The new NBA All-Star Game format will see each conference’s leading vote-getter assemble a lineup from proficient veterans and newcomers alike.
The NBA has announced the 24 players who’ll be All-Stars this season, but we still don’t know which players will be playing for which team. That mystery will be solved Thursday, when the league announces the rosters after captains LeBron James and Stephen Curry make their selections in a secret draft.
Despite calls from fans, coaches and even some players for the league to televise the draft — or at least make the pick order public after the fact — the league hasn’t budged from its stance that the All-Star draft will be conducted in private. But that doesn’t mean we can’t have some fun.
Using the same rules that James and Curry will follow when they draft, we’ve picked our teams from the pool of players to recreate what might be happening behind closed doors. For those unfamiliar with the rules of the draft, here’s a quick refresher:
As the top vote-getter among the starters, LeBron James will serve as one captain and will have the first overall pick.
Stephen Curry, the top vote-getter from the Western Conference, will serve as the other captain and pick second.
The picks will alternate until all eight players voted in as starters by the fans, media and players have been selected.
When the draft moves on to picking from the reserves, the order will reverse. Curry will pick first, followed by James.
The captains do not need to meet any positional quotas when filling out their rosters. Curry himself has joked that he might pick nothing but guards.

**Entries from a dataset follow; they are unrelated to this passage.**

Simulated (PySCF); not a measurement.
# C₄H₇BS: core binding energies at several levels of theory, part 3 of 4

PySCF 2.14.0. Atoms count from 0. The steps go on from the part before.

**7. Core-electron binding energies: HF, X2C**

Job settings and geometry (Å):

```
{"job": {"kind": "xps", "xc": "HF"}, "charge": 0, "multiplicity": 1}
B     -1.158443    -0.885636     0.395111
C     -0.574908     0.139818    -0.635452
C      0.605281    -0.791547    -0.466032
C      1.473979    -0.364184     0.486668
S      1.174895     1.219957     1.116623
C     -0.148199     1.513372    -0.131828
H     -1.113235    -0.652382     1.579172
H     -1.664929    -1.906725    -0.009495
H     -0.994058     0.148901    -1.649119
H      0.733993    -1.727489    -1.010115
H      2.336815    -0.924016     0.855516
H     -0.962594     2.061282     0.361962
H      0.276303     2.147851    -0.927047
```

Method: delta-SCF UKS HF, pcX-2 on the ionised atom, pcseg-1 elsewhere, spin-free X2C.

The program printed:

Since James and Curry are a bit busy with games Tuesday night, we turned to our writers to step in for them and make their draft picks. Chris Forsberg will play the role of Curry, while Kevin Arnovitz will act as James and make the first overall pick.
On to the draft!
Drafting the starters
Arnovitz: An All-Star Game MVP in 2012, Durant has a rightful claim as the best player on the board. And a team that can feature either LeBron or KD for 48 minutes should be indomitable. Durant said Tuesday morning about potentially playing against Curry, “I’m prepared to switch out on Steph in the pick-and-roll, force him to the rim and block his shot.”
Forsberg: Tasked with defending a LeBron/Durant combination, Team Curry needs Antetokounmpo’s length and motivation to shine on a big stage. More importantly, Curry ensures he doesn’t get dunked on by the Greek Freak two years in a row.
Arnovitz: We’re not going to let a little grudge get in the way of exhibition basketball, are we? Shot-making is king in the All-Star Game, and Irving is the game’s best virtuoso finisher.
Forsberg: Curry probably doesn’t desire to see Harden on the other side of the ball again this season (well, at least until the Western Conference finals). Adding six-time All-Star Harden gives Team Curry serious scoring firepower in the backcourt.
Arnovitz: The NBA is hosting a game that requires no practice and is fueled by showmanship? Sounds like a job for one Joel Embiid.
Forsberg: Somehow the guy who scored 52 points at All-Star Weekend last year, shattering the game’s all-time scoring record, is still on the board.
7. LJ: DeMarcus Cousins, C, New Orleans Pelicans
Arnovitz: There’s enough love in the frontcourt of Team LeBron for both Joel Embiid and Boogie Cousins, and we hope a couple of high-low specials.
Forsberg: Playing in New Orleans last season helped fuel Davis’ scoring outburst; now Team Curry will hope a little home-field advantage can inspire Compton native and USC product DeRozan.
Drafting the reserves
9. SC: Draymond Green, F, Golden State Warriors
Forsberg: Team Stephen has to take a Warrior here and elects to beef up the defense with a primary LeBron antagonizer.
10. LJ: Klay Thompson, G, Golden State Warriors
Arnovitz: Three years ago this week, Thompson dropped 37 points in a single quarter, which is a near-perfect résumé item for an All-Star Game.
Forsberg: With Durant on the other side and having been snubbed a starting spot, the reigning league MVP has no shortage of motivation to show out in the All-Star Game.
Arnovitz: This is the year I fell in love with Beal’s step-back jumper and various other stylings. The man is primed for an All-Star showing.
Forsberg: Unicorn in L.A.! Curry and Porzingis can search Staples Center for a good spot to trade circus shots before the game.
Arnovitz: For sheer stage presence and shot-making, Lillard is as fun as any player in the league. After a two-year hiatus, he’ll be raring to go.
Forsberg: Team Stephen welcomes Love with open arms and no finger-pointing. They do mention how weird it is that LeBron picked Kyrie but not Love.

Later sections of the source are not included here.